Decisions

ADR-106: Generic migrate-service-to-fresh-host playbook + manifest-driven wizard

The `warp-01 → warp-02` cutover that triggered this work is the third host migration the fleet has run (after `db-shared-01 → db-buzzy-01` via `postgres-migrate-database` and the implicit `runner-01 → runner-02` swap…

#106

ADR-106: Generic migrate-service-to-fresh-host playbook + manifest-driven wizard

Status: Proposed Date: 2026-04-26 Related: ADR-067 (playbooks as the unified primitive — this ADR is one more concrete release_flow under that contract), ADR-068 (playbook runtime architecture — names the executors this playbook composes today and the executors it will collapse to in Phase 2/3/4), ADR-088 (observability lifecycle — silence-before-delete, inherited via destroy-host), ADR-089 (host security lifecycle — snapshot-before-delete, inherited via destroy-host), ADR-092 (host vs project separation — this playbook spans both layers), ADR-093 (manifest-driven project tools — the wizard reads service metadata from the manifest), ADR-104 (dry-run-on-history adaptive gate — this playbook obeys the maturity gate), ADR-107 (gates as playbook primitives — the per-step gate stack model this playbook follows).

Context

The warp-01 → warp-02 cutover that triggered this work is the third host migration the fleet has run (after db-shared-01 → db-buzzy-01 via postgres-migrate-database and the implicit runner-01 → runner-02 swap that happened by hand in March 2026). The first two were one-shot scripts; the third was scoped as a warp-specific cutover playbook (migrate-warp-to-warp-02.yaml per the original warp #330 brief and abandoned PR #675). Mid-session on 2026-04-26 the operator named the pattern: "the playbook could be generic at some point, we just need a wizard to populate the repo, the server, etc". The third-time-is-a-pattern heuristic from the operator memory feedback_pipelines_over_ai.md"AI is scaffolding, pipelines are the target" — applies directly: a service-specific cutover playbook is a one-time scaffold; a generic cutover playbook plus a wizard that populates its inputs from the project manifest is a fleet-permanent pipeline.

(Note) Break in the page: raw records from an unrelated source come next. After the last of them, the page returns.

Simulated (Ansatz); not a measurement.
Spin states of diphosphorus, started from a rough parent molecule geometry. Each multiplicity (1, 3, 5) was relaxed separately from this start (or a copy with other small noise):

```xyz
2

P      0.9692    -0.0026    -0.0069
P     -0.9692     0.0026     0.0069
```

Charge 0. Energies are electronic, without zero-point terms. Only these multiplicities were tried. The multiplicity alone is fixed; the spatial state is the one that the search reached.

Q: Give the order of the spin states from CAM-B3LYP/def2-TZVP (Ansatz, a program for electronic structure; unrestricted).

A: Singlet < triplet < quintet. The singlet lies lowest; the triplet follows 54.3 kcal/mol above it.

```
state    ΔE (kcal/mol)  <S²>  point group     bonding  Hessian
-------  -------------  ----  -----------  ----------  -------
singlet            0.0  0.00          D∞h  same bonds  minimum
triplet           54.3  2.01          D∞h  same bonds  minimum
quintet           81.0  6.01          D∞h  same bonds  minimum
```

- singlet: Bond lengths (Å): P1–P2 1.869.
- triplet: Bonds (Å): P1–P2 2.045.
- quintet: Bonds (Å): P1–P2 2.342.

The forces pushing toward the generic shape are concrete. Every gyrum service onboarded after warp (distill, buzzy, future services) will need this same migration capability; if every service ships its own per-service migration playbook, the fleet acquires N copies of the same 13 steps with the per-service literals (warpdistill) substituted. That is the exact drift mode feedback_warp_is_design_reference.md warns about — divergent forks of the same logic, hand-maintained, accumulating per-service quirks that mask real bugs. The forces pushing against the generic shape are also real: a generic playbook is harder to debug for any single service because the failure mode names are abstract (service_id not warp), the smoke step contract has to assume a standard /api/version endpoint, and the install-playbook lookup has to assume a standard ansible role layout. The first concrete invocation will reveal which assumptions break — that is the standing risk and the reason the dry-run-then-real-fire cycle (warp #313 / ADR-104) is the maturity gate before any service trusts the playbook to drive its production cutover.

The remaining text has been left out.